Dynamic Stiffening in Polyurethane Elastomers through High Strain Rate Microparticle Impact


Yuchen Sun


Yuchen Sun 1,2,3, You-Chi Mason Wu 1,2, David Veysset 2, Steven E. Kooi 2, A. A. Maznev 1,2, Timothy M. Swager 1,2, Keith A. Nelson 1,2, and Alex J. Hsieh 2,4

Author Affiliation: 

"1 Department of Chemistry, MIT, Cambridge, Massachusetts 2 Institute for Soldier Nanotechnologies, MIT, Cambridge, Massachusetts 3 Department of Materials Science and Engineering, MIT, Cambridge, Massachusetts 4 U.S. Army Research Laboratory, FCDD-RLW-MG, Aberdeen Proving Ground, MD 21005-5069"

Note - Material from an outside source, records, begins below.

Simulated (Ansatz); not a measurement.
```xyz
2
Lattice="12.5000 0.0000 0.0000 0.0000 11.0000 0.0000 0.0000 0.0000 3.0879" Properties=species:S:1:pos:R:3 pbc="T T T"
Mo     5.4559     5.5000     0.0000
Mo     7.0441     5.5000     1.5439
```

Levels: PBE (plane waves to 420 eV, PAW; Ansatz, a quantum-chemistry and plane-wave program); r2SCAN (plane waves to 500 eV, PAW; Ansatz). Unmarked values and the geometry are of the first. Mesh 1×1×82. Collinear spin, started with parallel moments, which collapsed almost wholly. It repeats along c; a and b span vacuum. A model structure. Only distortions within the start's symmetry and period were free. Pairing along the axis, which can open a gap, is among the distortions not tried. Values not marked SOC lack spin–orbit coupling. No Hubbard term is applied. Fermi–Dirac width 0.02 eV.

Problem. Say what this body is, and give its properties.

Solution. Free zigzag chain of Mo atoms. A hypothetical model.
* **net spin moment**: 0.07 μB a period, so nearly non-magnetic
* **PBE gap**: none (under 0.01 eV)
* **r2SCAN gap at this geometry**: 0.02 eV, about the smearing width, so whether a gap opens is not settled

This study compares the high strain-rate impact responses of polyurethanes to investigate the molecular dependencies of dynamic stiffening. We use the laser-induced microparticle impact test (LIPIT) platform to perform microscale impacts and measure material response. Dynamic mechanical analysis and differential scanning calorimetry are used to obtain dynamic glass transition temperatures, and solid-state nuclear magnetic resonance spectroscopy is used to probe segmental mobility. Dynamic stiffening in polyurethanes is found to correlate strongly with both glass transition temperatures and segmental mobility and results suggest segmental mobility to be an important determinant of the extent of dynamic stiffening in elastomers. The impact response of polyurethane is compared to that of the more commonly studied polyurea. Dynamic stiffening in both elastomers show a clear dependence on soft segment length, although further differences in impact response may be a result of differences in hydrogen bonding. This study uses polyurethane to systematically understand the molecular dependencies of dynamic stiffening and provides a foundation for further design and testing of dynamic stiffening in synthetic elastomers.